Won't you be right back into permit issues doing that?
A building permit may be required but we could always use the "had to do this as the roof was unrepairable" reason which would negate the permit requirement here.
The only clearance height reference I can find from BC Hydro is this:
BC Hydro clearance requirements are generally greater than Code requirements.
1. Across highways, freeways, and expressways: 7.1 m (written permission required)
2. Across streets, lanes, alleys and pipeline ROW: 5.5 m (18 ft)
3. Across driveways to commercial and industrial premises: 5.5 m (18 ft)
4. Across driveways to residential garages: 4.5 m (15 ft)
5. Across ground normally accessible to pedestrians only: 3.5 m (12 ft)
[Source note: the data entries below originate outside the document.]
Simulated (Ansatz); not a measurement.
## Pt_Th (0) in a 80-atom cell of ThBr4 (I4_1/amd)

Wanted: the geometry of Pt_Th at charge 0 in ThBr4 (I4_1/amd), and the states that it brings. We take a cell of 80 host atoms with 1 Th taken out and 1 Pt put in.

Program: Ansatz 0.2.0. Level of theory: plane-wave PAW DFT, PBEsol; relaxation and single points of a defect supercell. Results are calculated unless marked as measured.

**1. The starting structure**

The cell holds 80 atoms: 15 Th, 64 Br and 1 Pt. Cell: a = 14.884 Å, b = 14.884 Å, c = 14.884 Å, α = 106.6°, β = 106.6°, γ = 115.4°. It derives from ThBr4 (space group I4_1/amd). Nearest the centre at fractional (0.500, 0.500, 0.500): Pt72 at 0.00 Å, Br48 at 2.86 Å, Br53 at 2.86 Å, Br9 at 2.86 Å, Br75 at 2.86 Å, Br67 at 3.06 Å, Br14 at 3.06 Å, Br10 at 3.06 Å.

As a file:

Now what's confusing is that on pg. 4 of the attached pdf they note that the clearance over the garage roof is too low. Except the #5 clearance requirement says "Across
ground normally accessible to pedestrians only". I would argue that a roof is neither ground nor normally accessible to pedestrians.
Fact of the matter is, the house was completely re-wired and upgraded to 200A service which necessitated a new aerial drop over the garage. And there's no way there's 12 ft of clearance above the garage roof now.
If push comes to shove I may investigate running the service to the garage first. But that's a heck of a lot of expense.